Figure 2b. Area Visualization of all 425 farms in the Waterloo North CSD, North Waterloo, Ontario. Proportionately, Waterloo North had significantly less woodland available (20 percent less) of its agroecosystem than did the Christian B. Snyder farm. Moreover, 64 percent of the CSD’s improved land was in crops, with the remaining 36 percent in pasture, hay, garden and orchard. A very small amount (.2 percent) was dyked marshland.

The Snyder farm’s livestock intensity was 15.2 livestock units per km2 (LU/km2) on their 178 ha parcel, and the grazing intensity was 2.04 ruminant units per ha of pasture. This was lower than the Waterloo North CSD which had a very high livestock density of 28.2 LU/km2 and 2.19 ruminants per ha of pasture. The Snyders had 100 cords of firewood on hand in 1871 (50 per household), compared to the 7,530 cords of firewood produced in the Waterloo North CSD, which averaged to 18 cords of firewood per farm. One can assume that when Christian B.’s son Joseph cleared 40 ha of woodland and sold hundreds of cords of wood to local mills (after he received his 217 acre share of the farm in 1872), he was following in his father’s footsteps (Figure 1a). Perhaps, Christian B. had sold large quantities of cordwood to local mills before his son Joseph took up the wood business.

Farm Energy Flows

The Snyder farm is one of the few in the Farm Energy Profile project that produced more energy from a human edible crop (wheat) than from feed crops. In 1871, the Snyders produced 250 bushels (bu) of spring wheat, 100 bu of fall wheat, 170 bu of barley, 600 bu of oats, 280 bu of peas, 360 bu of potatoes, 2,500 bu of turnips, 3 bu of mangel-wurtzel, 1,500 bu of carrots, 90 bu apples, 4 bu plums, pears, or other fruit, 4 bu of grass or clover seed, and 800 pounds of maple sugar. The Waterloo North CSD grew the same crops, plus rye, corn, grapes, and small quantities of rye, beans, buckwheat, hops, and tobacco. Waterloo North farmers produced 56,621 pounds of maple sugar, or 133 pounds per farm. Snyder’s 800 pounds of maple sugar indicates that he was using his woodland in more ways than drawing out wood to be sold to local mills. He also benefited greatly from the annual flow of maple sugar coming from his woodland.

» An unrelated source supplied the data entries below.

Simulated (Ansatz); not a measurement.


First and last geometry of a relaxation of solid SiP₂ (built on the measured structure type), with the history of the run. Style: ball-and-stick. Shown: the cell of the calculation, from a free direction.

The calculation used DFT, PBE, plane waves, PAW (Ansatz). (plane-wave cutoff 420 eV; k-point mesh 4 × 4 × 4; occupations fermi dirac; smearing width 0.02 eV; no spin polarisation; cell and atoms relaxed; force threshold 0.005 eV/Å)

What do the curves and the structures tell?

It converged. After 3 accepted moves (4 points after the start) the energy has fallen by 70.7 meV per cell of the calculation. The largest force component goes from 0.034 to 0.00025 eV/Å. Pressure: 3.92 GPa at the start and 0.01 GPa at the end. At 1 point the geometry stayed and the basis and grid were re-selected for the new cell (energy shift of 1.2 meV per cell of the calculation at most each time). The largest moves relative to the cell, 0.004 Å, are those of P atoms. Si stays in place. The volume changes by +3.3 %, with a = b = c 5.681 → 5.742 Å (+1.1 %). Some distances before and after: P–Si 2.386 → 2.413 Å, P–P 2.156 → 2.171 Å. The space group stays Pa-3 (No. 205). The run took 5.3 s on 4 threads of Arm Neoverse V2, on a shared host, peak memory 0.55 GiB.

In terms of energy flows from fodder, the Snyder farm consumed much larger amounts of feed than the average farm in Waterloo North. However, their mix of pasture, hay, and residues was quite similar to the township’s, proportionally. The Snyder farm’s residues were 4.26 times greater than the average farm in the Waterloo North CSD. However, when considering that Synder’s 178 ha farm was roughly five times the size of the average farm in the Waterloo North CSD, there is not a great difference in residues proportionally. The Snyder farm and the Waterloo North CSD also had very similar ratios of pastureland to hayland. Additionally, both reused 100 percent of their biomass (see figures 4a and 4b).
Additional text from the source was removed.